A Study of Tabu Search for Coloring Random 3-Colorable Graphs Around the Phase Transition

Introduction

Given a simple undirected graph G = (V(G), E(G)), where V(G) = {v₁, v₂, …, v_n} is a set of n vertices (n is usually called the “order” of G) and E(G) ⊂ V(G) × V(G) a set of m edges, and a set C = {c₁, c₂, …, c_k} of k colors, a k-coloring of G is any assignment of one of the k available colors from C to every vertex in V(G). More formally, a k-coloring of G is a mapping c: V(G) → C. The k-coloring problem (k-COL) is to find such a mapping (or prove that none exists) such that adjacent vertices receive different colors (called “proper” k-coloring). More formally, a proper k-coloring of G verifies {v_i, v_j} ∈ E(G) → c(v_i) ≠ c(v_j). The tightly related optimization version of k-COL is the graph coloring problem (COL): Determine a proper k-coloring of G with k minimum, i.e. the chromatic number χ(G).

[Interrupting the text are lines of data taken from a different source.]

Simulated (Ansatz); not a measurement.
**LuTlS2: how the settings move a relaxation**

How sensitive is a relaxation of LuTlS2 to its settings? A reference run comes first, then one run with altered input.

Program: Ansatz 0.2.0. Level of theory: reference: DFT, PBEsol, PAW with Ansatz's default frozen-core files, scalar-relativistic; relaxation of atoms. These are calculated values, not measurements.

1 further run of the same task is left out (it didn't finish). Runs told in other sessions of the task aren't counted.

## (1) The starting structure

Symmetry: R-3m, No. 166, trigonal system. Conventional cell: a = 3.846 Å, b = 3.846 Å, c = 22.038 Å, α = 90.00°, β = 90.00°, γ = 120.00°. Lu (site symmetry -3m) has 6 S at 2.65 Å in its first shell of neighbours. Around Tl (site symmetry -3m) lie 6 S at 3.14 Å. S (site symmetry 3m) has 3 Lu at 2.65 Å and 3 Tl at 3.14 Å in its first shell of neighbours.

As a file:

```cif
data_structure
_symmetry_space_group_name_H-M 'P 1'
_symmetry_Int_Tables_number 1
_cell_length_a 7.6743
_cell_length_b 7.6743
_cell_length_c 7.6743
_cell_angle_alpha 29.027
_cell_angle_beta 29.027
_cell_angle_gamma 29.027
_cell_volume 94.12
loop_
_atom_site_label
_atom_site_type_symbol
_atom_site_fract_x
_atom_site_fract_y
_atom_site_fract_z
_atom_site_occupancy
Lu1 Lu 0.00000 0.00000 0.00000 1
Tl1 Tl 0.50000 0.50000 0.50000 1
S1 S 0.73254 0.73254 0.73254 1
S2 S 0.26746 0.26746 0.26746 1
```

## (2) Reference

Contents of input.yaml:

k-COL is known to be NP-complete when k ≥ 3 for general graphs (Garey & Johnson, 1979; Karp, 1972). It remains NP-complete even for particular classes of graphs, including, for instance, triangle-free graphs with maximum degree 4 (Maffray & Preissmann, 1996). Classes of graphs for which 3-COL can be decided in polynomial time are discussed, for instance, in (Alekseev et al., 2007; Kochol et al., 2003).

Another way to express the difficulty of a combinatorial search problem is to consider the phase transition phenomenon which refers to the “easy-hard-easy” transition regions where a problem goes from easy to hard, and conversely (Cheeseman et al., 1991; Dubois et al., 2001; Gent et al., 1996; Hartmann & Weigt, 2005; Hogg et al., 1996; Monasson et al., 1999), see also (Barbosa & Ferreira, 2004; Krzakała et al., 2004; Zdeborová & Krzakała, 2007) for k-COL. Various phase transition thresholds (noted τ hereafter) have been identified for some classes of random graphs. For 3-COL, τ seems to occur when the edge probability p is such that 2pn/3 ≈ 16/3 according to Petford & Welsh (1989) (referred as τ_w in the rest of the paper), when the mean connection degree 2m/n ≈ 5.4 (τ_c from Cheeseman et al. (1991)), when 7/n ≤ p ≤ 8/n (τ_h from Eiben, van der Hauw, & van Hemert, 1998), when 2m/n ≈ 4.6 (τ_g from Culberson & Gent, 2001), or when p ≈ 3/n + 3(n - 3)(1 – 1/6^2/n)/2n (τ_e from Erben (2001)). Note that τ_e and τ_w are similar to the upper bound of τ_h (8/n). τ_c and τ_g are also similar but τ_c holds only for graphs that are first transformed (before solving) using three “particular reduction operators” (Cheeseman et al., 1991). Additionally, τ_e was characterized just for equipartite graphs and τ_w only for equipartite and uniform graphs. Henceforth, we use the terminology outside of τ_h (or τ_c or τ_g, etc.) to indicate parameter values outside of the indicated τ setting.